Pressure Points

If West Virginia is to advance to its second consecutive Sweet 16, it must cope with Northwestern State's deep rotation and full court press.

Just as West Virginia employs a pair of unique weapons (the Beilein offense and the 1-3-1 defense) so too do the Demons, who use a true ten man rotation and a variety of presses to bedevil opponents. Both weapons were in evidence on Friday when the small Louisiana school shocked Big Ten bully Iowa with waves of substitutes and relentless back court pressure in its 64-63 win.

A press, of course, isn't a rarity, but the Demons do use several different versions of it to confuse foes. At times, they will run it end-to-end, doubleteam the ball on the inbounds pass and trap aggressively, while at other junctures they will play it in a three-quarter court look while jumping in the passing lanes. They used both versions to good effect against Iowa, and turned the Hawkeyes' offense into a disconnected mess down the stretch.

West Virginia, with its structured game, will have to emphasize patience and good decision making to keep the game from spiraling into an up and down affair. It's a classic matchup of widely divergent styles that should be quite entertaining to watch.

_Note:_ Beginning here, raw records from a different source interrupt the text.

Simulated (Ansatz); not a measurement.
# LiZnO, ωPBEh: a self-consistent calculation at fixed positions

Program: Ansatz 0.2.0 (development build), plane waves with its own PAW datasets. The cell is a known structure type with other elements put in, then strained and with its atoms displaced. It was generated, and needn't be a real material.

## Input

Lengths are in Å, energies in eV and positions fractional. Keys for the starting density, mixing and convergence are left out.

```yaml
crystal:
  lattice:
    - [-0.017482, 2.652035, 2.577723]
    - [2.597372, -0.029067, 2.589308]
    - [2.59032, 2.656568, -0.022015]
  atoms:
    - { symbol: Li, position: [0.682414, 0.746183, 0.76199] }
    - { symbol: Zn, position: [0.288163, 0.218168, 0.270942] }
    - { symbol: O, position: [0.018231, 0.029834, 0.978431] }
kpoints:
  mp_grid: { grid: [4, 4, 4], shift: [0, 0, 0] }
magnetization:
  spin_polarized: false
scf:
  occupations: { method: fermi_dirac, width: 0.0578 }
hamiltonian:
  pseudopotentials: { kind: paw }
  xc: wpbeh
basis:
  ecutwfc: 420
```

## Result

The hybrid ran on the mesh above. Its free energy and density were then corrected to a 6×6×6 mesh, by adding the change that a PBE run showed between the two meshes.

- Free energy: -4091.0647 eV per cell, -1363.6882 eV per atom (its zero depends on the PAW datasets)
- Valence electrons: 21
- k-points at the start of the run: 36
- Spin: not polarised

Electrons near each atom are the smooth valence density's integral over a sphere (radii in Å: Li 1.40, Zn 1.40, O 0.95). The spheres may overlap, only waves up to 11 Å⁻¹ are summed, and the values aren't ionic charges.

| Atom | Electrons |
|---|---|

"Northwestern State likes to run and jump and create turnovers instead ofplaying halfcourt defense. They like to get it up and down and create tempo," West Virginia point guard J.D. Collins analyzed. "I have to make sure I don't dribble into traps, and be smart when I'm making passes, because they are a long team. But I do have to be aggressive when I'm attacking, and as long as I do that, I can help get other guys open and give them some space."

As Collins notes, WVU must have a balanced approach to defeating Northwestern State's press. They have to avoid traps, but can't be so tentative that it makes it easy for the Demons to get into doubleteams. To that end, the Mountaineers will likely try to keep the ball in the middle of the court and get the ball over the Demons' first line of defense, and hopefully set up some two on one or three on two situations.

The second means the 14th seeded Demons use to create problems is its ten-man rotation. Northwestern State has ten players averaging at least 13 minutes per game, and occasionally substitutes an entire new five player platoon during games. It's an approach that Northwestern State head coach Mike McConathy developed long ago to compete with more talented teams.

"I've been doing that since I was coaching in junior college," said McConathy, who, much like John Beilein, developed a unique system to make his squads more difficult to prepare for. "It allowed us to stay competitive with other schools, and it also allows us to keep our intensity level up throughout the game."

In that way, the two outstanding characterisitics of Northwestern State are entwined. The Demons likely couldn't apply their frentic press for long stretches without the depth they employ, but with fresh legs constantly coming into play, they are able to keep relentless pressure on opponents. The deep rotation also helps keep everyone on the team involved, because there's nothing like playing time to keep individuals happy.

Another problem posed by Northwestern State's rotation is one of matchups, and in some cases, simply keeping up with who is on the floor. Much of West Virginia's scouting report is focused on opposing players, and their strengths and weaknesses. The players on the floor often dictate the offensive plays and efensive sets that WVU will run, and with ten players in the rotation instead of eight, there will be several additional combinations to deal with.

"With all those players, it can de difficult to remember who does what," head coach John Beilein said. "And it can be tough to differentiate between some of them. We're used to preparing for an eight man rotation, but theirs run ten or 11 deep. It will be important for our guys to know them and what they do. We have a smart team, though."

The collision of styles will be one of jarring contrasts, and the team that is able to run and execute its system the best will, almost certainly come out on top. Two items on the stat sheet will likely give a strong indication as to which team will come out on top: turnovers and scoring runs.

West Virginia, of course, values the ball like a precious jewel, while the Demons play the role of thief, averaging 17.8 turnovers forced per contest. Anything under ten in this game, and WVU likely comes out on top.

Scoring runs, or, more accuratley, scoring droughts, will also be critical. Northwestern State held Iowa scoreless a stretch of 9:48 in the first half, and outscored the Hawkeyes 17-3 down the stretch to roar back for the win. On the other side of the coin, West Virginia has suffered through several lengthy scoring droughts of their own this year, and could be susceptible to more against the Demon defense.